Fears of a global recession have provoked panic selling, especially in financial and resource stocks. At present, FTSE is down 25% on its level of a week ago.
HBOS continues its volatile path, shedding almost one-fifth of its value as it falls way below the price indicated by Lloyds TSB’s all-share offer for the company.
Barclays is another to suffer a double-digit percentage fall after it confirmed it is considering a number of options, including a possible fund raising. Rumours persist that the bank is looking to raise funds from existing shareholders as a means to boost its tier 1 ratio to the levels required by the government.
As stock markets across the globe plummet, fund manager Schroders is also hard hit.
Fears that a global recession will sap demand for commodities is prompting a cut in metal prices, which undercuts the likes of miners Rio Tinto, BHP Billiton, Xstrata and Fresnillo.
Billionaire shop owner Philip Green has denied talk that he has picked up a 3% stake in supermarket giant Sainsbury’s from forced seller Robert Tchenguiz. Monaco-based Green, who owns the Arcadia fashion group and made a fortune by turning round Bhs, was responding to an article in the Daily Mail that said he paid £125m, or 250p a share, for the stake.
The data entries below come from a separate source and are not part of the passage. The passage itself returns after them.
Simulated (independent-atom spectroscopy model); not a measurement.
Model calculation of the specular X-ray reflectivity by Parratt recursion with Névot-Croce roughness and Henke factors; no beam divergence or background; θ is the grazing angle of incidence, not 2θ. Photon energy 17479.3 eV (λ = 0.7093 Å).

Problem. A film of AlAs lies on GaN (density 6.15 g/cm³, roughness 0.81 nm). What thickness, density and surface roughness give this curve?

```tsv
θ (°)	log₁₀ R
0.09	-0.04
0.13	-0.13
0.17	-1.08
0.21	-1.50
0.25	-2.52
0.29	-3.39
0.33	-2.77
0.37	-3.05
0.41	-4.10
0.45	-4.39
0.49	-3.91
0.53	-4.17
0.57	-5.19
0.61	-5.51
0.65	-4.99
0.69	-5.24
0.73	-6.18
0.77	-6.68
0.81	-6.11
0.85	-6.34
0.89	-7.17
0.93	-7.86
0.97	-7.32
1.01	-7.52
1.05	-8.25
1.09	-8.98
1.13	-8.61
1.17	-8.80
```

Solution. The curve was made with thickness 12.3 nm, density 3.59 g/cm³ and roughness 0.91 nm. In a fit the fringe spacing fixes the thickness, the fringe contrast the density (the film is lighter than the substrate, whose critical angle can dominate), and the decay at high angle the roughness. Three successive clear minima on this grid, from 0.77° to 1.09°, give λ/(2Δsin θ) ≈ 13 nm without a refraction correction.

Admiral is all at sea despite saying it is on track to “hit or exceed” analysts' consensus profit estimates for 2008 following a good third quarter, the car insurance giant claimed Friday. Analysts are concerned at increasing competition for the group’s Confused.com insurance quote comparison site, where margins are being squeezed.
Oil and gas group Soco International rallies hard after receiving an early stage bid approach.
Oil & gas facilities service provider Petrofac says demand remains robust over the past three months with a continuing positive outlook for new project awards. "Trading performance to 10 October has been in line with our expectations and cash balances at the end of September were in excess of $650m," it added.
Fallen High Street retail giant Woolworths is wanted on rumours that Sir Alan Sugar is building up a stake.
Indian outsource group Infosys will not raise its 600p offer for business software group Axon, seemingly leaving the way clear for a higher rival offer from HCL. Axon withdrew its recommendation of Infosys's offer after HCL trumped it with a 650p per share cash bid.
Abacus Group has agreed terms a recommended offer from Avnet Inc worth 55p a share in cash, valuing the electronic components distributor at £42.2m.
E2V's first half will show good progress with the good growth in electronic tubes offsetting slower growth from sensors and semiconductors.
Engineer Renishaw said trading for the three months to end September had been strong and while worldwide economic conditions are uncertain the group remains confident of prospects for the current year.
Enterprise Inns edges higher despite broker Teathers reducing its target price on the heavily indebted pubs owner to 122p, after removing the impact of conversion to a REIT from its valuation model.
Real Office Group, floated in September last year to buy commercial interiors businesses, has received an offer to buy a 74.4% stake in the firm. A possible cash partial offer from Leander, which owns two commercial interiors firms CFC and Pacific Interiors, has been pitched at 16p a share.